SPAG-4D takes your 360° panoramic photos and videos and turns them into explorable 3D scenes using Gaussian Splatting. Walk through your panoramas, fly around them, and view them from any angle.
You give it a 360° photo or video. It gives you back a 3D scene you can explore.
Under the hood, SPAG-4D uses AI models working together:
- PanDA (Panoramic Depth Anything, CVPR 2025) figures out how far away everything in your photo is — tuned specifically for 360° images with sharp depth edges
- Edge Refine uses the panorama's own RGB edges to sharpen depth boundaries even further
- SHARP (Apple's ML-SHARP) adds fine detail, realistic lighting, and refined surfaces
Alternatively, you can use Depth Anything V3 (DA3) for the latest general-purpose metric depth, or legacy DAP for the original model.
The result is a dense cloud of 3D Gaussians (tiny colored blobs) that reconstruct your scene in full 3D.
- 360° to 3D -- Convert equirectangular panoramas into 3D Gaussian Splat scenes
- PanDA depth -- CVPR 2025 model fine-tuned for 360° panoramas with LoRA and Möbius augmentation for robust, sharp depth
- Edge Refine -- RGB-guided filtering sharpens blurry depth edges using the panorama's own color detail
- Sky dome -- Instead of clipping sky pixels, a backdrop sphere fills the sky so there's no black void when looking around
- Depth model choice -- Switch between PanDA (default, 360°-tuned), DA3 (latest general-purpose), and DAP (legacy)
- DA3 Projections -- Extract DA3 depth via Cube Map or Icosahedron projection, intelligently normalized and stitched.
- Standard output -- PLY files work with gsplat, SuperSplat, and any 3DGS viewer
- Compressed output -- SPLAT format is ~8x smaller for sharing on the web
- Preloaded Test Image -- Easily test the app instantly upon loading the UI
- Maximum detail preservation -- Low-pass filter tuned to 0.001 (10x more detail than stock SHARP)

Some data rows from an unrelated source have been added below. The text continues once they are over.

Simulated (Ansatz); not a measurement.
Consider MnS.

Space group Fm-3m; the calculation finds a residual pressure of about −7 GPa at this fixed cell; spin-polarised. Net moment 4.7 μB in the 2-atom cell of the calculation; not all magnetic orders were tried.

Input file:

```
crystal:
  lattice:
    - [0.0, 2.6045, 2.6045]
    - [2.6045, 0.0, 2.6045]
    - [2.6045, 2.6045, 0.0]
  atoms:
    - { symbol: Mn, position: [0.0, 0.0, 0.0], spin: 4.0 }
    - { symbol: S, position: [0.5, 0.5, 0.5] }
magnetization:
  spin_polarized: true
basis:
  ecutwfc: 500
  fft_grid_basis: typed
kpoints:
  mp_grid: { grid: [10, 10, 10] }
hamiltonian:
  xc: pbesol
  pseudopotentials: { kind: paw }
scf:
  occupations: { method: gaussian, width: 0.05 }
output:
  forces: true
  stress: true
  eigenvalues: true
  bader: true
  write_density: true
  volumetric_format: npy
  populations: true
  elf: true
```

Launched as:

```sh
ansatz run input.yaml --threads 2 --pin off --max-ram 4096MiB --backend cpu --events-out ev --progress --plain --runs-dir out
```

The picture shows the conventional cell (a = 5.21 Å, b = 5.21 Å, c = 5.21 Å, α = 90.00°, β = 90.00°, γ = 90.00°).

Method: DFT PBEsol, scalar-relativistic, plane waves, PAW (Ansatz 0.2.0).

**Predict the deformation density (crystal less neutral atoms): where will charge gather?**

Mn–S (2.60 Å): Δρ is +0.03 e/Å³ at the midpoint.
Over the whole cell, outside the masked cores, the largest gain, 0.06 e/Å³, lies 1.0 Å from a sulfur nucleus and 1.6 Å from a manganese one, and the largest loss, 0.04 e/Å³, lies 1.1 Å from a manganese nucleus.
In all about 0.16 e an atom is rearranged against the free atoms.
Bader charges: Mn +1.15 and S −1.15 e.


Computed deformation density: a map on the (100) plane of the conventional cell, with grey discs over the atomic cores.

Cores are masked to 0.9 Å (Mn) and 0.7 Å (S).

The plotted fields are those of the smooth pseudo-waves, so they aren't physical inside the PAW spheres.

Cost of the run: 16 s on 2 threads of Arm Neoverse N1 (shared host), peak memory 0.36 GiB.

- Overlapping depth patches -- Reduces visible seams at cubemap face boundaries
- Full color refinement -- SHARP refines colors, opacities, and scales simultaneously
- Correct disparity computation -- Normalized focal length for accurate 3D geometry
- DINOv2 patch alignment -- Cubemap size auto-validated against 384px patch grid
- Cubemap or icosahedral projection -- 6-face (fast) or 20-face (higher quality) modes
- 360° video support -- Automatically extracts frames and converts each to 3D
- Temporal smoothing -- EMA smoothing across frames for depth, opacity, scale, and color to reduce flickering
- Visual odometry stabilization -- Optional camera shake removal
- Frame-precise trimming -- Set start time and duration to process just the part you need
- Web UI -- Upload, adjust settings, and preview results in a built-in 3D viewer
- CLI -- Batch processing, scripting, and automation
- Python API -- Integrate SPAG-4D into your own projects
- A computer running Windows, macOS, or Linux
- NVIDIA GPU with 8GB+ VRAM is strongly recommended
- About 6 GB of free disk space (models download automatically on first run)
- Download the SPAG-4D
.ziparchive. - Extract the folder to your
C:\drive or Desktop. - Open the folder and double-click
install.bat.- This will automatically download an embedded Python distribution, configure CUDA 12.1, and install all models.
- Wait for the terminal window to say "Installation Complete!".
- Double-click
run.batto start the application.
Why Embedded? This guarantees SPAG-4D won't break your existing system Python installations or conflict with other AI tools.
Open a terminal (PowerShell on Windows, Terminal on Mac/Linux) and run:
git clone --recurse-submodules https://github.com/cedarconnor/SPAG4d.git
cd SPAG4d
If you already downloaded it before, run this to make sure everything is up to date:
git submodule update --init --recursive
This keeps SPAG-4D's files separate from the rest of your system.
Windows (PowerShell):
python -m venv .venv
.\.venv\Scripts\activate
Mac / Linux:
python -m venv .venv
source .venv/bin/activate
You should see (.venv) appear at the start of your terminal line. That means it worked.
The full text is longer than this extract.